It hasn't even been a month since the release of Windows 10 and Microsoft's newest desktop operating system has been stirring up one privacy related controversy after another. The latest addition is company's rather bold decision to change the license agreement, giving it the power to disable counterfeit games and unathorised hardware on computers running Windows 10.
The Redmond-based software mammoth has updated its End User License Agreement Terms and Conditions (first spotted by PC Authority) to note that it will not tolerate counterfeit games or hardware on any Windows 10-powered machine.
The company "may automatically check your version of the software and download software update or configuration changes, including those that prevent you from accessing the Services, playing counterfeit games, or using unauthorised hardware peripheral devices," the 7(b) clause of the revised EULA reads.
While the specifics are largely unclear, the statement suggests that Microsoft is taking a big stand against the usage of illegally obtained games, an ill practice that is significantly reducing the revenue of PC game developers alike. Whether this also extends to non-games applications, well the license explictly says games (for now), so probably not. Why Microsoft is differentiating between illegally obtained games and other apps is anyone's guess.

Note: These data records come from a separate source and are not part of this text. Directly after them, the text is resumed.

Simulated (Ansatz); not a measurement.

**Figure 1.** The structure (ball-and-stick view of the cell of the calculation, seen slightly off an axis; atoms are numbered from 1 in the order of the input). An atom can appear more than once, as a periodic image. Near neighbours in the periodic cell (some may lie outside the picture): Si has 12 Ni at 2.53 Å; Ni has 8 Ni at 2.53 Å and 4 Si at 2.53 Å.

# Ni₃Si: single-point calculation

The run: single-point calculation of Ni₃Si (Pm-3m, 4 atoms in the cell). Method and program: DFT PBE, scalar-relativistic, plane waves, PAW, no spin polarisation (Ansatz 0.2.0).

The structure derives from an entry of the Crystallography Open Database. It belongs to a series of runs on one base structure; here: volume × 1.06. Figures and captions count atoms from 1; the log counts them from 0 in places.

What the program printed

When contacted for details, a Microsoft spokesperson offered nothing more than a boilerplate statement. "We take claims of intellectual property infringement seriously and review them in accordance with our standard procedures. We also continue to review the content of our Windows Store periodically as described in this blog post, as we work to deliver a great customer experience and provide fair and transparent developer policies and enforcement."
It is unclear how exactly the company detects "counterfeit games" on a Windows 10 machine.
Within days of release, Windows 10 was criticised for its stand on privacy, with features like Wi-Fi sense and Cortana, amongst others, taking the blame. Since then the OS has been embrioled in one privacy related controversy after another.